Integrating Teradata with Amazon Redshift Using the AWS Schema Conversion Tool

David Gardner is a solutions architect and Pratim Das is a specialist solutions architect for Analytics at Amazon Web Services.

Teradata provides long-standing data warehouse solutions, with many customers and applications running on its platforms. As companies migrate to the cloud, they are using Amazon Redshift as part of their cloud adoption. Recently AWS announced support for Teradata as a source for the AWS Schema Conversion Tool (AWS SCT). With this capability, you can easily integrate Teradata schemas into an Amazon Redshift model. Once both source and target schemas are in place, you can use AWS SCT to set up agents that collect and migrate data to the target Amazon Redshift schema. In this post, we provide an example of how to integrate these two technologies easily and securely.

Introduction to the use case
At a high level, the architecture looks like the following diagram:

Figure 1: Teradata to Amazon Redshift migration using AWS SCT agents

About Teradata
Teradata has been a leading solution provider in the data warehousing space for decades, with many customers and workloads running on its solutions. Most of these solutions run within the customer’s data center. As companies begin to move to the cloud for its elasticity and speed to market, there is a need to integrate the rich datasets in these Teradata systems with systems in the cloud.

About Amazon Redshift
Amazon Redshift is a fast, fully managed, petabyte-scale, columnar, ANSI SQL-compliant data warehouse. It provides a simple and cost-effective way to analyze all your data using your existing business intelligence (BI) tools. Amazon Redshift delivers fast query performance by using columnar storage technology to improve I/O efficiency and parallelizing queries across multiple nodes. Amazon Redshift has custom JDBC and ODBC drivers that you can download from the Connect Client tab of the Amazon Redshift console, allowing you to use a wide range of familiar SQL clients. You can also use standard PostgreSQL JDBC and ODBC drivers. Data load speed scales linearly with cluster size, with integrations to Amazon S3, Amazon DynamoDB, Amazon EMR, Amazon Kinesis, or any SSH-enabled host.

About AWS SCT
The AWS Schema Conversion Tool makes heterogeneous database migrations easy by automatically converting the source database schema and most of the custom code to a format that is compatible with the target database. The custom code that the tool converts includes views, stored procedures, and functions. Any code that the tool can’t convert automatically is clearly marked so that you can convert it yourself. For information about supported source and target databases, see the AWS SCT User Guide.

Your source database/data warehouse can be on-premises or in Amazon RDS or Amazon EC2. The target database can be in Amazon RDS, Amazon EC2, or Amazon Redshift. AWS SCT supports the conversions shown in the following diagram. In this post, we focus on conversion from Teradata to Amazon Redshift. You can use a similar approach to other data warehouses such as Oracle, IBM Netezza, Greenplum, HPE Vertica, and others.

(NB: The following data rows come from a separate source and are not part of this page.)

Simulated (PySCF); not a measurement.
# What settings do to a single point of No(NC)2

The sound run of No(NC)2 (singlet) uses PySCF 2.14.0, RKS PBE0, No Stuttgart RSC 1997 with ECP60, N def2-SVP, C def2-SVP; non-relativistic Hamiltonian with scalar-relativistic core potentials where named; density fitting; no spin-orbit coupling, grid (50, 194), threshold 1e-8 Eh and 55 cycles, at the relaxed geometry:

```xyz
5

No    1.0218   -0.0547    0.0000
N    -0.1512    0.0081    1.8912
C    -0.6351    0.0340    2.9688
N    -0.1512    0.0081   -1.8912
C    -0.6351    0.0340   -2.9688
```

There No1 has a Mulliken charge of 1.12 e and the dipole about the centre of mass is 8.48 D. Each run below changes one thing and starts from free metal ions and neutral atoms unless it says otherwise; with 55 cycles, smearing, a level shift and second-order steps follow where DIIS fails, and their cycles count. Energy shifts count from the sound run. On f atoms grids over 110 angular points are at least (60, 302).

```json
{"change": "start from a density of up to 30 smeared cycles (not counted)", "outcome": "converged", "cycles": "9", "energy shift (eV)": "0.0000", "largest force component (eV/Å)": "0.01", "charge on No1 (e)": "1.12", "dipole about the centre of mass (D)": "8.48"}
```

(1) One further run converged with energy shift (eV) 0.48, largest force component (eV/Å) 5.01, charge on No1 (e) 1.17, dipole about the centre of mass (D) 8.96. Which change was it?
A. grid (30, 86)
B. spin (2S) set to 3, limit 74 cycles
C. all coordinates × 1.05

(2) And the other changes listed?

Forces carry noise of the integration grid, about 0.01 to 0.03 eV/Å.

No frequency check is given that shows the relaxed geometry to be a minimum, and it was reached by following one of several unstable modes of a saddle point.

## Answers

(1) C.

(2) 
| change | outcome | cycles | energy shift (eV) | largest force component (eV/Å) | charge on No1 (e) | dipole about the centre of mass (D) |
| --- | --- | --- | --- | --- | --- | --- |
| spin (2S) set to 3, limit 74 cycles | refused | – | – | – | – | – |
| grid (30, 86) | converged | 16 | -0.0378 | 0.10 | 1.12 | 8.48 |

Figure 2: Supported conversion in AWS Schema Conversion Tool

Unlike OLTP databases, in which you can do a one-off full load followed by change data capture (CDC), for data warehouses, you can typically extract data and then load subsequent changes in batches using your application.

The AWS SCT extractors were designed to facilitate the full load process. The extractors were designed with the following two key capabilities to support the full load process:

Quickly move large numbers of records using multi-threaded data extraction and load processes.
In case of failure, an extraction process can restart from the point of failure, rather than from the beginning of the entire data extract.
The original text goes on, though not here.